What Should I Know About Divorce And The Family Business?

In a divorce, businesses are treated just like any other asset. Depending on whether the business is community property, separate property, or both, there can be many ways to divide it.

If the business was inherited or owned before marriage, the business could be a mixture of community and separate property. The following only concerns community-property business.

For a community property business, you can sell the business and split the proceeds. Though businesses are generally not sold during a divorce because selling the business is difficult and leaves one or both spouses without work, it does solve the problem of have the business appraised.
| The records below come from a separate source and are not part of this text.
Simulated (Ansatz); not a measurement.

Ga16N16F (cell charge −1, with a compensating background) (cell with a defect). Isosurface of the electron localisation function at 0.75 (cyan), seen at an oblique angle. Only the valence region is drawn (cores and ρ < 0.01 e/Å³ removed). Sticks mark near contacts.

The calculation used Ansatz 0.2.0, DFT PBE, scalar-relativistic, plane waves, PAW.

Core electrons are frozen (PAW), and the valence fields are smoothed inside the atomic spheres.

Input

The divorcing spouses can also continue operating the business together or divide the business. In general, former spouses cannot work together, but economic realities may keep them together. If a business has more than one location, the divorcing spouses can work in different parts of the business and operate them independently. However, even if the business is a restaurant with more than one location, it is unlikely that all the locations have the same value. Furthermore, the divorcing spouses might find themselves competing for the same clientle. Issues such as who owns the business name, images, and logos, who hires employees, and how to maintain quality in two separate venues must be taken care of. Because most businesses are not set up to handle a division such as this, the business will likely be awarded to the spouse most capable of running it.

In many divorces, one spouse will be given the business. Subsequently, he or she will be ordered to pay the other for his or her community share in the business. The business’ value must be acceptable to or decided by a court. The value can be fair market value if there is evidence of that value, but the legal value of the business will probably be used. As far as legal value is concerned, it does not matter whether the business can sell or for what prices similar businesses have sold. Without a contract, the value of your business will be based on opinions of accountants and appraisers. The legal value could be established using the investment value of the business or another, court-approved method.

There is case law that supports “buy-sell” arrangements in finding the value of a business during divorce, but any agreement reached is surmised to be made with undue influence and can be voided. For a “buy-sell” agreement to be binding, the divorcing spouses must both be represented by independent counsel negotiations.

Once the value of the business is determined, each spouse must be compensated with assets of equal value by payment in cash and/or a promissory note.

The fight over a business’ value can be quite expensive. Couples seeking a divorce should explore methods of resolution that will lessen the costs as much as possible. Retaining one appraiser with the option to bring in your own experts if you disagree with the results is one way to cut costs. Couples may save money and preserve their working relationships by employing mediators to help resolve issues. Parties should consult with an attorney before finalizing a mediated agreement, however.

There is a method called “collaborative divorce” in which divorcing spouses work together and with their attorneys, accountants, and “coaches” to come to agreements in their divorce in a cooperative manner.

Before a couple decides to divorce, they should consider the consequences and all issues that will have to be resolved. The break up of the family and the business may take years to sort itself out.